It's been a tough couple of weeks for airline passengers.
On April 9th, United had to try to explain why it had pulled a paying passenger from his seat and dragged him down the aisle and off the plane (fortunately a plane still on the ground). More recently an American flight attendant was observed fighting with a passenger over a baby stroller.
There are several issues raised by the events of April 9th: Airlines as a Mode of Transportation; Load Factors and Bumping Passengers; What's the Law; Prohibited Speech; Crisis Communications 101; and What to Do?
Let's, as they say in the theater, "take it from the top."
Airlines as a Mode of Transportation
Air travel has always been problematical. Prior to the Wright brothers, many designs (with flapping wings like birds and such), if set aloft from on high, simply ended in humiliating crashes. For the Wright boys, it involved their, ultimately successful, need to blend technology, engineering, and physics.

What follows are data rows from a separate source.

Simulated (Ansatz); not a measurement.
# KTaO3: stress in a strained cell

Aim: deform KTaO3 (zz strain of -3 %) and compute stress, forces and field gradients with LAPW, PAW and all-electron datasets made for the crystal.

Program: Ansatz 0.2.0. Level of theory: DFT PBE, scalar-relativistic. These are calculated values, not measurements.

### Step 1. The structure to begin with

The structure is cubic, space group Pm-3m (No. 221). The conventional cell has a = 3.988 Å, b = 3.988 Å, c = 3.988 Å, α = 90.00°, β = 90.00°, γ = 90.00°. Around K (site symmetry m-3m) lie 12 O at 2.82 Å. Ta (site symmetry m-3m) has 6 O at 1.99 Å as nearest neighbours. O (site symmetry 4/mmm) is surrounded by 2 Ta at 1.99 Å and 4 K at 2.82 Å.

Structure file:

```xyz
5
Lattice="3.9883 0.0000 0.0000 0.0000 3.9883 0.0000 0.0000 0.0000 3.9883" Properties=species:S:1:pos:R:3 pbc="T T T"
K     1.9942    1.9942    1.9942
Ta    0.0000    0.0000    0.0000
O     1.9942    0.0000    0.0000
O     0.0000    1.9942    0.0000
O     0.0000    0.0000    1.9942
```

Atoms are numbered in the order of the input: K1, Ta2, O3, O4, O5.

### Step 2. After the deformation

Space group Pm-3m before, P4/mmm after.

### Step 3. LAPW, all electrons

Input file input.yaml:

Today's commercial aircraft have solved most of those problems. When the weather's right, they seem capable of lifting the equivalent of one's high school gymnasium off the ground, enabling hundreds of complaining occupants to sit in chairs miles in the sky, covering in hours distances that, 200 years ago, would have required their ancestors months to traverse (as Louis C.K. has observed; Google: "louis ck complaining flying").
Notwithstanding this engineering accomplishment, airplanes and the companies that operate them, have become dysfunctional as a mode of transporting humans.